Data Model
Data Model
An abstraction that organizes elements of data and how they relate to each other. It can easily translate to database modeling, as this is the essential end state.
It's also an iterative process. Data engineers continually reorganize, restructure, and optimize data models to fit the needs of the organization.
Data Modeling process:
- Conceptual
- Logical
- Physical
SQL
Structured Query Language is a domain-specific language used in programming and designed for managing data held in a relational database management system (RDBMS).
DDL
DDL is short name of Data Definition Language, which deals with database schemas and descriptions, of how the data should reside in the database.
- CREATE : to create a database and its objects like (table, index, views, store procedure, function, and triggers)

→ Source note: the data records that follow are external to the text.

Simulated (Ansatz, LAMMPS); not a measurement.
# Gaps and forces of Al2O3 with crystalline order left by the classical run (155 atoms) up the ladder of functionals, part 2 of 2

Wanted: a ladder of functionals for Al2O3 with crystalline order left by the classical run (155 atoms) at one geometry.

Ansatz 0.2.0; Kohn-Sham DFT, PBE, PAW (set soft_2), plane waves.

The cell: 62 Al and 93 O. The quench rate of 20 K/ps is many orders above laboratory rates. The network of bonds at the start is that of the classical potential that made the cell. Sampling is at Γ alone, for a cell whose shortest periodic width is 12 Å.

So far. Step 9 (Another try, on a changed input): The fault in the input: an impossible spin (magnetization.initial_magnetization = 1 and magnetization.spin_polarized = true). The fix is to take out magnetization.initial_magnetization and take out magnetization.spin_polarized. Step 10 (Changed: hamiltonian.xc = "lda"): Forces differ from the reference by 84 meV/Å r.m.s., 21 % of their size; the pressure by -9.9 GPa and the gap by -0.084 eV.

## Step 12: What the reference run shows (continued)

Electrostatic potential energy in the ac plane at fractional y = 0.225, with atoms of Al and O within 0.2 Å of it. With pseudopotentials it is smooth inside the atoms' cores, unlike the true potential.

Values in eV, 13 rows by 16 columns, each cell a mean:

- ALTER : alters the structure of the existing database
- DROP : delete objects from the database
- TRUNCATE : remove all records from a table, including all spaces allocated for the records are removed
- COMMENT : add comments to the data dictionary
- RENAME : rename an object
DML
DML is short name of Data Manipulation Language which deals with data manipulation and includes most common SQL statements such SELECT, INSERT, UPDATE, DELETE, etc., and it is used to store, modify, retrieve, delete and update data in a database.
- SELECT : retrieve data from a database
- INSERT : insert data into a table
- UPDATE : updates existing data within a table
- DELETE : Delete all records from a database table
- MERGE : UPSERT operation (insert or update)
- CALL : call a PL/SQL or Java subprogram
- EXPLAIN PLAN : interpretation of the data access path
- LOCK TABLE : concurrency Control
DCL
DCL is short name of Data Control Language which includes commands such as GRANT and mostly concerned with rights, permissions and other controls of the database system.
- GRANT : allow users access privileges to the database
- REVOKE : withdraw users access privileges given by using the GRANT command
TCL
TCL is short name of Transaction Control Language which deals with a transaction within a database.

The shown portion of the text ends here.